In Namundi v. Rocky’s Ace Hardware, LLC, 81 Mass. App. Ct. 665 (Apr. 30, 2012), plaintiffs were severely burned in a flash fire that erupted when vapors from a can of paint stripper were ignited by the hot water heater in plaintiffs’ basement. The label had a warning printed on the bottom that had the words “DANGER!” and “POISON!” in large capital letters, illustrated with a skull and crossbones. Following those words, the label stated in still-capitalized, but somewhat smaller, letters, “EXTREMELY FLAMMABLE. MAY BE FATAL OR CAUSE BLINDNESS IF SWALLOWED. VAPOR HARMFUL. SKIN AND EYE IRRITANT. Read other cautions and HEALTH HAZARD INFORMATION on back panel.”

Plaintiffs sued the retailer and manufacturer of the paint stripper in Massachusetts Superior Court alleging the stripper was improperly labeled, defectively designed and unreasonably dangerous. The trial court directed a verdict for defendant on the failure-to-warn claim, ruling that the labeling complied with the Federal Hazardous Substances Act (“FHSA”), 15 U.S.C. §§ 1261 et. seq. (2006), and the jury found defendants not liable on the design defect claim. After denial of their motion for a new trial, plaintiffs appealed, arguing that the label did not comply with the FHSA and its regulations. Plaintiffs asserted that: (1) by capitalizing the word “poison” and making it larger than the word “flammable,” defendant improperly used “poison” as a “signal word” causing plaintiffs to discount the balance of the warning as simply an explanation of the product’s poisonous qualities; and (2) a specific warning about the flammability of the vapor, as distinguished from the stripper itself, should have been placed on the label in the principal display panel.

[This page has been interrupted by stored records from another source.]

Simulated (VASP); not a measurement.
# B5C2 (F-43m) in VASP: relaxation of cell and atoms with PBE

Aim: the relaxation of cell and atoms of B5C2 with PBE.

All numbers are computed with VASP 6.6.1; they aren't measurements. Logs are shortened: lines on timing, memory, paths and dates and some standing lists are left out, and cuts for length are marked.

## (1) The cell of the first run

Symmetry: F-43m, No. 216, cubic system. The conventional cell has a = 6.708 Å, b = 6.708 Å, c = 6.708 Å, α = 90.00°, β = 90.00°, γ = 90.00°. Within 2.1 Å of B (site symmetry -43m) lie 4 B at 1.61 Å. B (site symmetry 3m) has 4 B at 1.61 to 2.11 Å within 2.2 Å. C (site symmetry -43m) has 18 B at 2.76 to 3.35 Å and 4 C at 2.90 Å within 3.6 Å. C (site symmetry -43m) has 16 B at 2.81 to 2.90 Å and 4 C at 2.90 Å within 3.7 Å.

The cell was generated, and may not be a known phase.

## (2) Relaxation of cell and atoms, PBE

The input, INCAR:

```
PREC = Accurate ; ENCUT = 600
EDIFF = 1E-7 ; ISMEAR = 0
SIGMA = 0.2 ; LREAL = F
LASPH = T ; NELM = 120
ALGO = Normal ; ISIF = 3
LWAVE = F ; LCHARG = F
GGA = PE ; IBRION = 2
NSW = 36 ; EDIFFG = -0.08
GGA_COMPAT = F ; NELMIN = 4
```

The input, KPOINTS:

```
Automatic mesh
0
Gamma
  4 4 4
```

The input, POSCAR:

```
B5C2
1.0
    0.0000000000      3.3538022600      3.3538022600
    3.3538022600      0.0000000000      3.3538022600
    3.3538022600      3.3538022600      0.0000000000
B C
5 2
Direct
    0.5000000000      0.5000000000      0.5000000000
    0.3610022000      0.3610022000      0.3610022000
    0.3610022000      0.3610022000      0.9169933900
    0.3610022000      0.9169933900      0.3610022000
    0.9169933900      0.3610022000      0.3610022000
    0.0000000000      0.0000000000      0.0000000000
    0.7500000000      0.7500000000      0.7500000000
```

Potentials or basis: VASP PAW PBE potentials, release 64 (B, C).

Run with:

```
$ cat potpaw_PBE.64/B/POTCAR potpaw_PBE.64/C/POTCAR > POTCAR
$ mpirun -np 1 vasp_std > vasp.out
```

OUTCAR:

Making extensive reference to specific regulations under the FHSA, the Massachusetts Appeals Court rejected both of plaintiffs’ arguments. First, the court held that although the regulations are unclear as to whether “poison” may be used as a signal word, it was undisputed that the regulations required the word to appear on the label in capital letters and there was no prohibition against capitalizing the word, whether classified as a signal word or not. The court also rejected plaintiffs’ argument that, pursuant to a regulation requiring all label statements of principal hazard to appear in the same size and style, the word “poison” should have been the same size as “flammable” so that neither hazard would be emphasized to the detriment of the other. The court found the regulation cited by plaintiffs inapplicable because “poison” was not a “principal hazard” under the regulatory scheme; rather, it fell under the separate category of “other cautionary material,” which includes all labeling statements other than “signal words” or “statements of principal hazard(s).”

Turning to plaintiffs’ second argument, the court held the FHSA did not require specific warnings concerning vapor flammability to appear on the primary display panel, citing and following a decision of the United States Court of Appeals for the First Circuit in a similar case. In that case, the court held that a flammable cleaning agent’s labeling was sufficient where the container’s label stated that the cleaner was “EXTREMELY FLAMMABLE,” and provided additional warnings concerning the build-up of vapors on a different display panel. Here, the label explicitly stated in capital letters in the principal display panel that the stripper was “EXTREMELY FLAMMABLE” and further directed the reader to the back panel where vapor flammability was exhaustively explained. The fact that the stripper was flammable in different material states, or that some states are more flammable than others, did not render each physical state a distinct “principal hazard” that must be warned against in the principal display panel. Such a requirement is not found in the current regulatory scheme, and to the extent the Consumer Product Safety Commission determines that amplified or more specific warnings should be required, the FHSA provides the Commission with authority to so require.